You're not going to improve employment unless you allow these businesses to grow. That's got to be a starting point for any kind of economic management.

HARLOW: Will you be on the road now trying to get other Republicans on board with you in this effort?

LAVIN: Well, I have told the Clinton campaign, look, I'm committed to this and I'm happy to help in any way I can. I will personally be voting for Hillary Clinton, and I'm happy to act as a spokesman in any way they see fit.

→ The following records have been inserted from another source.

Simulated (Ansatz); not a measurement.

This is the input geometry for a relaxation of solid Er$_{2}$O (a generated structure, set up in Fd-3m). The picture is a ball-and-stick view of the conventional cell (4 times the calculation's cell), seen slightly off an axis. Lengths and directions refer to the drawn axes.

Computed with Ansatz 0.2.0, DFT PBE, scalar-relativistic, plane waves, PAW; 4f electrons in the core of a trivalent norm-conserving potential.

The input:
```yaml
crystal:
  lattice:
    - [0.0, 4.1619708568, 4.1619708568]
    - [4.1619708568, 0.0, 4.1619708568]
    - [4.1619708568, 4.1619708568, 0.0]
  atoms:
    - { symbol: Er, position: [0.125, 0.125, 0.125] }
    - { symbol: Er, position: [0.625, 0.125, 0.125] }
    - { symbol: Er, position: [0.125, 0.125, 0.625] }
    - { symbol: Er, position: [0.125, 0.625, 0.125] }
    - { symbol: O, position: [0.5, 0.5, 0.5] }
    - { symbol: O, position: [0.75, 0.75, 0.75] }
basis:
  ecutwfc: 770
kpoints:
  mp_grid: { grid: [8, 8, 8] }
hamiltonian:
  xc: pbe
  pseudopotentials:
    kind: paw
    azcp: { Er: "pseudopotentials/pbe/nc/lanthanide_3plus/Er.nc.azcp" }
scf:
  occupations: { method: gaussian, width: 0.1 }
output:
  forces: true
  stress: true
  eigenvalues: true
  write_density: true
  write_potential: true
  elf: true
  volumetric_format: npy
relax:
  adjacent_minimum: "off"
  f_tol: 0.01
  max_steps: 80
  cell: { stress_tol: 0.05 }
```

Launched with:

HARLOW: Quite a change of heart for someone who has never voted for a Democrat in their life and formerly of the Reagan administration. Frank Lavin, interesting discussion. Thank you.

LAVIN: Thank you, Poppy.

HARLOW: All right, ahead, this -- drive just a short distance from the Olympic stadium in Rio and you will find yourself in an area police rarely venture.

(BEGIN VIDEO CLIP)

UNIDENTIFIED MALE: The rest of Rio speeds past this vault taking nobody away with it. This is where the deals are done.

(END VIDEO CLIP)

WHITFIELD: A look at the dark underside in Rio de Janeiro when we come back.

(COMMERCIAL BREAK)

HARLOW: The Summer Olympic Games have kicked off. But not far from the bright lights of the Olympic stadium is a dark and dangerous part of Rio.

[19:25:04]Our CNN senior international correspondent, Nick Paton Walsh, reports that this is a side that remains very much out of the spotlight of the world.

(BEGIN VIDEOTAPE)

NICK PATON WALSH, CNN SENIOR INTERNATIONAL CORRESPONDENT (voice-over): Drive just past one Olympic venue and there sprawling in the dusk is the Rio that Brazil doesn't want you to see. You are heading with us into a place where police cannot go unless they want a gun battle.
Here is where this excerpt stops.